The encouraging news on GST readiness continues to pour in. The latest is on the training of the field officers who have a critical role to play in the actual implementation of the GST. The target set for the National academy of customs, excise and narcotics (NACEN) is 60,000 field officials. It is heartening to note that more than 44,000 field officials have already been trained by mid of Dec 2016. These field officials will be distributed between the centre and states.
Taking a cue from the “train the trainers” programmes that are quite popular in the skill up events, NACEN has done a good job by getting more than 2000 trainers ready. This figure is beyond the targeted figure of 1600. Besides this, there are 300 master trainers as well as 36 officers from the office of the Comptroller and Auditor General (CAG) who have received the necessary training. The training framework plays an important role in the implementation of any new system and the figures above show that adequate preparation is being targeted and achieved.

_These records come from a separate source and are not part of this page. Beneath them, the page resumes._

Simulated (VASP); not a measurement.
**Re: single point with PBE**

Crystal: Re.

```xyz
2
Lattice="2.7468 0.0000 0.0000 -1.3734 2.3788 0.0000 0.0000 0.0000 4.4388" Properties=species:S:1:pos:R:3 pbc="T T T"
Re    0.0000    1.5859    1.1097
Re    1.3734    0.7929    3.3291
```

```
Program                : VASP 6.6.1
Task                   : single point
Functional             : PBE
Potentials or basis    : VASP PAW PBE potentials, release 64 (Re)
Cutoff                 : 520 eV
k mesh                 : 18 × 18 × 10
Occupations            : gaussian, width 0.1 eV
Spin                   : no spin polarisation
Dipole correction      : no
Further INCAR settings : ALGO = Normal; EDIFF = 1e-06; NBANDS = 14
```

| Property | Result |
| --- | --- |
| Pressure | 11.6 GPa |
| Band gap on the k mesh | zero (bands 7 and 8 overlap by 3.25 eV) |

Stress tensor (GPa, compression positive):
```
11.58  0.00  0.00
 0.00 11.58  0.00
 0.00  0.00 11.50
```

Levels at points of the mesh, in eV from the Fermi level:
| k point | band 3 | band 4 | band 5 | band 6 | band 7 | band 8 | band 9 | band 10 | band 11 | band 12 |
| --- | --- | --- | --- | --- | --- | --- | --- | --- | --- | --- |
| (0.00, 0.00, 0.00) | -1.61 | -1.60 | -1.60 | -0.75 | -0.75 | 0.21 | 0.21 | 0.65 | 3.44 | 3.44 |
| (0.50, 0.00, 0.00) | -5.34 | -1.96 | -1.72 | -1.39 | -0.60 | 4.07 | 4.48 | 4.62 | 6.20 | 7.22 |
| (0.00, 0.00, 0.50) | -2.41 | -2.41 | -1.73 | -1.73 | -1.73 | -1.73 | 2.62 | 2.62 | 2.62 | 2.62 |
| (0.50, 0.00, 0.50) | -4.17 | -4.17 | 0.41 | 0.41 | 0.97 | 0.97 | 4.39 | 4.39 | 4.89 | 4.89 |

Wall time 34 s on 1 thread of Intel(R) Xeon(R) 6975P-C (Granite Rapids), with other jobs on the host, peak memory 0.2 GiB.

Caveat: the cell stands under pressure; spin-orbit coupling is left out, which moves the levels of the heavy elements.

The GST Network, on which the entire software being developed by Infosys will run, also needs relevant staff to operate it. Here also the CBEC officials have been deputed to carry out the action.
Though there is a lot of hype created by some states that GST and demonetization cannot go together as they cannot absorb the dual impact of revenue loss. They feel that the demonetization has impacted the small businesses the most and they may not be able to align to GST so quickly. However, the argument seems to be baseless. The small businesses with a turnover below 20 lakhs (10 lakhs in the case of NE states) are likely to be exempted from the purview of GST. For those between 20 to 50 lakhs would have the option to pay at a flat rate in the form of composition tax. The agricultural output is also likely to be exempted from GST. Thus, it is clear that the small businesses are not impacted by GST.
The base year for calculating the GST revenue loss for the states has been taken as 2015-16 which happens to be prior to demonetization. The centre has already accepted to compensate the states at the rate of 100 per cent for the revenue loss for the next five years. This insulates the states from any loss in revenue.
On top of it, both demonetization and GST actually are very important tools to curb black money. Demonetization is likely to strengthen the banking channels by bringing the larger part of the economy under them. Similarly, GST is likely to bring the business transactions online through the GST Network and improve the tracking. Thus both GST and demonetization are complementing each other in making the financial transactions traceable and targeting black money.
The GST is the much-awaited tax reform that is going to integrate India into one large market. The tax system would be simple and transparent as most of the taxes would be subsumed. The government’s resolve to pass on benefit accrued to the businesses on account of GST, to the people by way of the proposed anti-profiteering bill is also a major positive.